By Ryan Haggerty, Chicago Tribune –

CHICAGO — At least 20 people arrested or detained by Chicago police during Sunday’s NATO protests were released from custody overnight, according to other protesters and representatives of a lawyers’ organization offering them free legal advice.

Forty-five people were arrested during Sunday’s protests, police said.

(PHOTO: Mana Aliabadi dances in front of Chicago Police at Cermack Road and State Street, in Chicago, Illinois, on Sunday, May 20, 2012 during the NATO summit.)

About 30 protesters camped outside a police station just before dawn while waiting for others to be released.

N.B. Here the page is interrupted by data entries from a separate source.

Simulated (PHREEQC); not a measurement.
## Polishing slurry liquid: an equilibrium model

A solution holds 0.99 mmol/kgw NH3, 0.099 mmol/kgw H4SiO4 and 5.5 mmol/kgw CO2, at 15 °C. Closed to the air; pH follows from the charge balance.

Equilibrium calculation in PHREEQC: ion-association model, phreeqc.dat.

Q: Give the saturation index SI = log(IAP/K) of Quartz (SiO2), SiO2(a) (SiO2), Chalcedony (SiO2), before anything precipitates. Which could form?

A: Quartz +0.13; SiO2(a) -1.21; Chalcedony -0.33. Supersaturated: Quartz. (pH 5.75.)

One of those arrested was a freelance photographer who was covering the protests for Getty Images, said Mickey Osterreicher, general counsel for the National Press Photographers Association, who waited outside a police station until the photographer was released around 4 a.m.

Although the protesters were generally quiet, they erupted into cheers each time another person walked out of the station, welcoming them with hugs, high-fives, cigarettes and food.

As one man who was released walked past a group of police officers, he said, “See you guys tomorrow” and uttered an expletive at them. The officers didn’t react.

Most of those who were released were cited with violating city ordinances, but some were released without charges.

Noah Brooks, 27, of New Jersey, said he was arrested around 11:30 p.m. while taking photos of fellow protesters as they marched out of the Loop.

Police “kept rushing up and grabbing people, so I kept going back to take pictures of it,” Noah said moments after walking out of the station shirtless. “They just swarmed up and jumped on me.”

He said the officers who arrested him told him he had disobeyed an order to disperse, and after he arrived at the station he was told he was suspected of trying to steal a jacket and sunglasses from a police car.

Despite the allegations, he was released without being cited or charged.

“They were pretty much just like, ‘Did you learn your lesson?’” Brooks said as he dug his shirt and belt out of his backpack. “I was like, ‘I guess.’ Then they turned me loose.”

Chelsey Sprengeler, 19, said she was arrested Sunday evening after she sat on the ground and refused to move while police tried to clear protesters from an area where an anti-war march culminated in a rally.

Sprengeler, a student at the School of the Art Institute of Chicago, said she didn’t regret getting arrested.

“We wanted to continue our protest, and we didn’t want to be told when to leave,” she said after she was released around 3 a.m. She said she is due in court next month but isn’t sure of the charge that was filed against her.

She also said she tried to be as cordial as possible with police after she was arrested because she wanted them to realize that her protest was directed against NATO and other world organizations and leaders, not them.

“There are a lot of issues—person against person, us against the police—and it shouldn’t be that way,” she said.